Teachers, Students, and Sex
How did I miss this?
A teacher friend of mine pointed it out to me this morning, so I’m four days late in responding. And, boy,
do I have a response.
To summarize: An Oxford philosophy (or social and political theory) professor named Amia Srinivasan wrote a guest essay in the New York Times, published on September 3, called
“What’s Wrong With Sex Between Professors and Students? It’s Not What You Think.”
See what I’m sayin’? How did I miss it?
And here’s the thing: I would argue that what’s wrong with sex between professors (or any teachers) and students is not what Amia Srinivasan thinks.
Not because of her arguments about consent and power differentials, but because of her assumptions about teaching and learning.
Here’s an important quote from the article:
Teachers, as teachers, understand how to do certain things; students, as students, want to understand how to do those things. The tacit promise of the classroom is that the teacher will work to confer on the student some of his knowledge and understanding. In the best case, the teacher-student relationship arouses in the student a strong desire, a sense of thrilled if inchoate infatuation. That desire is the lifeblood of the classroom, and it is the teacher’s duty to nurture and direct it toward its proper object: learning. The teacher who allows his student’s desire to settle on him as an object, or the teacher who actively makes himself the object of her desire, has failed in his role as a teacher.

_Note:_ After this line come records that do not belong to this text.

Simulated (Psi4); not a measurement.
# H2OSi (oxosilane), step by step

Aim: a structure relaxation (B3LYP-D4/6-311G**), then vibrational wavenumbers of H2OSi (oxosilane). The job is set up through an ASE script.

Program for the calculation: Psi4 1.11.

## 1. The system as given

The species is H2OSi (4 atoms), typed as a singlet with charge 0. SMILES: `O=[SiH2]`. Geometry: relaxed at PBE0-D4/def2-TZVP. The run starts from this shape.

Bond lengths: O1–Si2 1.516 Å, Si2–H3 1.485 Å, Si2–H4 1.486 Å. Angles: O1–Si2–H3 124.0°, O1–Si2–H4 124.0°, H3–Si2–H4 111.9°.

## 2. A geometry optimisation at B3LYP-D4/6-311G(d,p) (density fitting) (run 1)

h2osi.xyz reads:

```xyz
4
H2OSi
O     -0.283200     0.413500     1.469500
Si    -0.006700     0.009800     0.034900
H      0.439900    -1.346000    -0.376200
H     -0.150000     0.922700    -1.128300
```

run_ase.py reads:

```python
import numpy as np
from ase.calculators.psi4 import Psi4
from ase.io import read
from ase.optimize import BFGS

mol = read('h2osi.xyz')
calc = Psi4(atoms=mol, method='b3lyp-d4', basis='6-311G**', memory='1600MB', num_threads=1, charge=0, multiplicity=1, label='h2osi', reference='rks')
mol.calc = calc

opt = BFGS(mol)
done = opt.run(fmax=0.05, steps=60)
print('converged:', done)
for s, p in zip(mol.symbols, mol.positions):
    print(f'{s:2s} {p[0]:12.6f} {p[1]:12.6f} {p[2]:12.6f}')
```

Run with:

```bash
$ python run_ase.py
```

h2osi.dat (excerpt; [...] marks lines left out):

OK, starting with the first sentence: This might be one definition of learning, that students want to understand how to do certain things that the teachers understand how to do. But
hunh.
I would define learning much more broadly as wanting to make sense of things for myself by integrating new information, practicing new skills, and — importantly — organizing all of this in a way that works for me. That changes me. That helps me understand me and other people and the subject matter and the world.
This problematizes the next sentence in the above quote about the “tacit promise of the classroom,” which is that teachers will (apparently) attempt to make students more like the teachers. I as a teacher will give my students some of what I already posses: my knowledge and understanding.
Sorry.
That’s balderdash.
Just ask Paolo Freire.
My job as a teacher is to help my students grow and develop as knowers in their own right. It is to help them forge relationships with the content I happen to have a particular (perhaps even passionate) relationship with in their own ways. My job as a teacher is not to make little me’s. It is to help others become through fruitful relationships not just with content but with other students and with me as well.
And, contrary to the final sentence in the above quote, teachers’ relationships with students in the classroom necessarily make teachers objects of students’ desire. And frustration. And disappointment. And hope. And hatred. The natural pushes and pulls on any significant, meaningful relationship.
Because teachers are , at bottom, whenever necessary, attachment figures to their students. They are
always
always
always
objects. They must be available for their students’ use as those students go through the stressful, “thrill[ing],” risky, desire-full, repulsive project of learning — that is, changing.
So, while desire is certainly one of the “lifeblood[s] of the classroom,” it’s not the only one. Fear is another one. Resistance and opposition are two more. Anxiety is a sure bet. Excitement and joy would certainly be welcome. I agree with Amia Srinivasan that “it is the teacher’s duty to nurture and direct” all these normal emotional/intellectual forces in ways that promote learning.
But I’m stuck on the notion that learning itself is an object. The teacher is an object, yes. Other students are objects. The content is an object or a series of objects. But learning? To me it’s the line that connects all these objects. It is
what emerges from relationships
with these objects — the content, the teacher, the students. The acts of teaching. The activities and assignments and tests. The ideas and thoughts, the words that are said and written. Lots of objects in a classroom.
But learning? It’s not an object. It is, simply (and complexly, beautifully complexly), organismic change.
Soooooo. If you’re a teacher and you feel sexually attracted to or seduced by a student, Amia Srinivasan is correct: It is not what you think. But it is also not what she thinks. It has to do with transference and countertransference, which are normal and informative sources of emotional and relational data that must be examined, not acted out on, so as to figure out what is really going on. (In short: Get thee to a psycho-coach!)
Teachers are not sexual partners to their students. They are developmental partners. Just like parents are. We forge a
sacred bond
with our students, no matter what age they are, that we alone are responsible for honoring.